By Will Bugler
A new briefing note from the UK Parliamentary Office of Science and Technology (POST), shows that the UK’s critical infrastructure like transport, energy, water and telecoms are vulnerable to climate change and its impacts. The note, released last month, also stresses that the interconnected nature of critical infrastructure systems means that shocks to one area often spread to other sectors which can lead to significant social and economic disruption.
The short report examines the main climate-related risks to the UK’s economic infrastructure, measures to reduce these risks and the main challenges to implementing resilience measures. Risks to the UK’s infrastructure emerge from both long-term changes in average climate which can reduce the capacity and efficiency of certain infrastructure types, and also from near-term, extreme weather events which can cause failure and disruption of essential services.
The report notes that, as a result of climate change, the UK is experiencing rising temperatures and sea levels, changing rainfall patterns, and an increase in the frequency and severity of certain extreme weather events (such as floods, droughts and heatwaves). These effects are already decreasing the capacity and efficiency of key infrastructure systems and causing direct damage to assets.
The recent Committee on Climate Change (CCC) 2019 report to Parliament concluded that while some progress has been made, no infrastructure sectors were reducing risks at an appropriate rate. This is significant as all infrastructure sectors must increase their resilience to ensure that the UK can continue to function under climate change. As the report notes, “infrastructure sectors are highly interdependent, relying on several other sectors to function reliably. This means that failure in one sector can spread rapidly between sectors and geographical areas.”
However, despite the interconnected nature of the risk, there appears to be a lack of overall co-ordination of resilience planning for UK critical infrastructure. “Stakeholders have highlighted that [there] is a lack of collaboration between infrastructure sectors, which limits providers’ understanding of risks arising from interdependencies.” According to the report.
Part of the problem lies in the differentiated but connected nature of the challenges faced by different infrastructure sectors. Many of the sectors share risks, but the level of planning and implementation of measures to increase resilience varies between sectors and can involve both technical and strategic measures. Sectors also have their own independent governance and operating processes and procedures that are often not well aligned.

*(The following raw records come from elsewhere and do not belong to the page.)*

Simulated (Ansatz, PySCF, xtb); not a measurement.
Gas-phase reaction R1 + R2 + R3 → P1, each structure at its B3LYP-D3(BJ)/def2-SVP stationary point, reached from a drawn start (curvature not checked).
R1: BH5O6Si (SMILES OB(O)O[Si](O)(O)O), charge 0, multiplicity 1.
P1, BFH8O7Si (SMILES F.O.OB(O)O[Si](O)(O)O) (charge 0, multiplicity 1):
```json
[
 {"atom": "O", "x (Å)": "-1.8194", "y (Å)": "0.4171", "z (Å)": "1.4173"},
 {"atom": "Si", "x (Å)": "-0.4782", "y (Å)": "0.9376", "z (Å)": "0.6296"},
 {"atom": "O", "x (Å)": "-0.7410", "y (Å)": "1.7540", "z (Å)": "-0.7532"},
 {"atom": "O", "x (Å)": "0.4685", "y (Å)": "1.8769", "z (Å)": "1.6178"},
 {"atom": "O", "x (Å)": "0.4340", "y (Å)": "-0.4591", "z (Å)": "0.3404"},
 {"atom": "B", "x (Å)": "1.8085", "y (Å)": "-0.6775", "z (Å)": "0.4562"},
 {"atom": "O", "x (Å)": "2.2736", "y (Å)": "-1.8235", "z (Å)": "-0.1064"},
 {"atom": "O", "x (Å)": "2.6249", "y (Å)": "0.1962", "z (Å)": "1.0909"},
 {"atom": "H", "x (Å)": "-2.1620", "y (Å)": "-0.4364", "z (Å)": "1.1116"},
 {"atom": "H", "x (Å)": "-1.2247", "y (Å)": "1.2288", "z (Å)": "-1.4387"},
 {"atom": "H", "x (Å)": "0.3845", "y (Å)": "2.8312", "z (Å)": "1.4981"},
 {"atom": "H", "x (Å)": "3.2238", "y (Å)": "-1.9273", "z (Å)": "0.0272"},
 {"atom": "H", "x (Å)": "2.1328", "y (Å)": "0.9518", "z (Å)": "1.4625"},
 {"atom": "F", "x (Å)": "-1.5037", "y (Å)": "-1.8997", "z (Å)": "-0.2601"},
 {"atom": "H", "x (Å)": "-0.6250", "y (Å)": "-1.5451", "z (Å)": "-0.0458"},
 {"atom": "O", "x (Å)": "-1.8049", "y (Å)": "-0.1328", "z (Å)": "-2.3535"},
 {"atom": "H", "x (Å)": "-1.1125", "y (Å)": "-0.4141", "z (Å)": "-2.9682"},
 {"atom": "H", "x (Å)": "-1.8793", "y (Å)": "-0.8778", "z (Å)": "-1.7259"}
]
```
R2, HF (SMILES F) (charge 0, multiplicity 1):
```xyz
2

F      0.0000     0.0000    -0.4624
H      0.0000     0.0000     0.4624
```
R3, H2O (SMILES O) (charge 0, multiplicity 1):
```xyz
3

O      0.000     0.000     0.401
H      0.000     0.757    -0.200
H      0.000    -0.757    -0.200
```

In order to encourage resilience planning, some sectors have been encouraged to act through government schemes or by the industry regulator. For example, Ofgem (the energy regulator) offers financial rewards for electricity and gas companies that meet certain performance targets.
In the lead up to COP26 there will be increased pressure on core infrastructure sectors to demonstrate their ability to withstand climate-related shocks and stresses. With this in mind, the UK’s National Infrastructure Commission (an agency that provides impartial, expert advice and recommendations to Government) is undertaking a study of the UK’s economic infrastructure resilience, due for publication in Spring of this year.